Volunteers pose for a picture in front of a house that was repainted as part of the the CHIPs program. — Provided
Volunteers pose for a picture in front of a house that was repainted as part of the the CHIPs program. — Provided

Archived Story

CHIP kicks off second summer in Austin

Published 5:30pm Saturday, July 12, 2014

AUSTIN — The Community Housing Improvement Program (CHIP) is about to kick off its second year working to improve homes in two Austin neighborhoods.

CHIP, part of the Vision 2020 initiative in cooperation with Habitat for Humanity, partners with homeowners to beautify and repair homes and yards.

Last year the group started in the northeast part of town, and this year it’s working to finish the northeast neighborhood — north of Queen of Angels Church — and it’s started working in a southeast neighborhood near Marcusen Park.

“We want to help out our neighborhoods,” Community Development Coordinator Brent Johnson said. “It’s a great way to get together and do something for your community. I think that’s excellent.”

Last year the group completed six homes, and it’s slated to tackle 13 this year.

Work is set to begin again on Saturday, July 19, with brush removal at 501 Seventh Ave. SE, a painting project at 802 Sixth Ave. SE July 25 and 26, and painting at 1009 Sixth Ave. NE on Aug. 2.

A great fit

Habitat for Humanity Freeborn/Mower Executive Director of Brigitte Campbell said a CHIP-Habitat for Humanity partnership was natural.

“It just seemed like a great fit for us,” Campbell said.

Habitat for Humanity oversees similar programs, including A Brush with Kindness and Rock the Block. CHIP focuses specifically on Austin neighborhoods.

CHIP’s goal is to work on two neighborhoods a year, starting phase one of a new neighborhood while finishing phase two of the other neighborhood.

“We feel that it’s going to be sustainable, and something we can do year after year,” Campbell said.

Some of the projects organizers plan to do this year include painting houses and cleaning out brush. Johnson said these are great projects for large groups, and can usually be finished in a day or two.

However, Johnson said whether the group can finish all the planned projects will depend on volunteers.

“[It] just depends on how big of a quantity of volunteers we have available,” Johnson said.

Volunteers have come from many places, including churches, clubs and businesses. St. Olaf Lutheran Church sent volunteers for the last project that was completed, which turned a yellow house green with a few coats of paint.

“We definitely need volunteers,” Johnson said. “We need all the help we can get. The more the merrier.”

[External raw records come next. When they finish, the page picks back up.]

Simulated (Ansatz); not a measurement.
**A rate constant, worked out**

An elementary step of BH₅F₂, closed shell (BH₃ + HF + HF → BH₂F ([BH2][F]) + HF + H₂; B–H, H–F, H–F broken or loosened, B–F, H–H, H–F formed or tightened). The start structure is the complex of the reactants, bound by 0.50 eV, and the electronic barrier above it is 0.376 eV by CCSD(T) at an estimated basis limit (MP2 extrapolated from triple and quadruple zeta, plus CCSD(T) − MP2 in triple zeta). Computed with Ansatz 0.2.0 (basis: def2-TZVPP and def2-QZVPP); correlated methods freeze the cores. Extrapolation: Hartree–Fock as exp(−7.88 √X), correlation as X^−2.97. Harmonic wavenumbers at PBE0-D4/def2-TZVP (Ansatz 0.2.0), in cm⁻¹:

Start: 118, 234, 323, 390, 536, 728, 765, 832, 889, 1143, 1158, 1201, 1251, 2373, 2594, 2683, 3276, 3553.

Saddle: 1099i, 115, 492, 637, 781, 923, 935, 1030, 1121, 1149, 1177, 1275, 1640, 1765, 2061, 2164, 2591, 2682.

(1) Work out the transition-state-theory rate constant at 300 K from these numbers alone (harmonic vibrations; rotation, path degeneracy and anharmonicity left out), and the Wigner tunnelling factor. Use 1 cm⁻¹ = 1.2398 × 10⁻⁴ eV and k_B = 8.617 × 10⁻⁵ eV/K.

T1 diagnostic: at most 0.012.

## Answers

But a high number of volunteers is not the only thing needed to finish the work. CHIP has worked to replace windows, doors and drywall, and the group completed siding, roofing and even foundation work last year. Such projects require carpentry skills, which is not always easy to come by in volunteer groups.

“They’re very grateful”

To decide which houses to work on, CHIP members drive around the neighborhood they’ve chosen and look for homes with aesthetic needs. After everyone agrees on the selections, members contact the homeowners to see if they are interested and willing to partner with CHIP.

According to Campbell, the program is similar to a loan: CHIP members provide the tools and volunteer labor, and the owner sets up a payment plan to repay Habitat for Humanity. Through donations, CHIP offers some grants. They also ask owners to be involved in the renovation.

“[We want them] be a part of their own project,” Campbell said.

If owners are unable to help with physical labor, Campbell said anything they can do is accepted, whether it’s making a pot of coffee or simply allowing volunteers to use their bathroom.

Johnson said the homeowners they have helped so far have all been grateful.

“The people that we’re serving, they’re very grateful for what we’re doing,” Johnson said.

CHIP painted one home where the owners could not physically climb ladders to paint. After the work, family members from out of town passed by the house thinking it was the wrong one.

Johnson said there is a noticeable change in the owners after a couple of hours. Because their home looks nicer, they start to have a better outlook on the project and for their home.

Since the program hasn’t been around Austin very long, Johnson worries many people don’t know about it. He hopes to get the word out about CHIP and bring in both volunteers and people in need.

Johnson’s goal is to help Austin be a better place by the year 2020.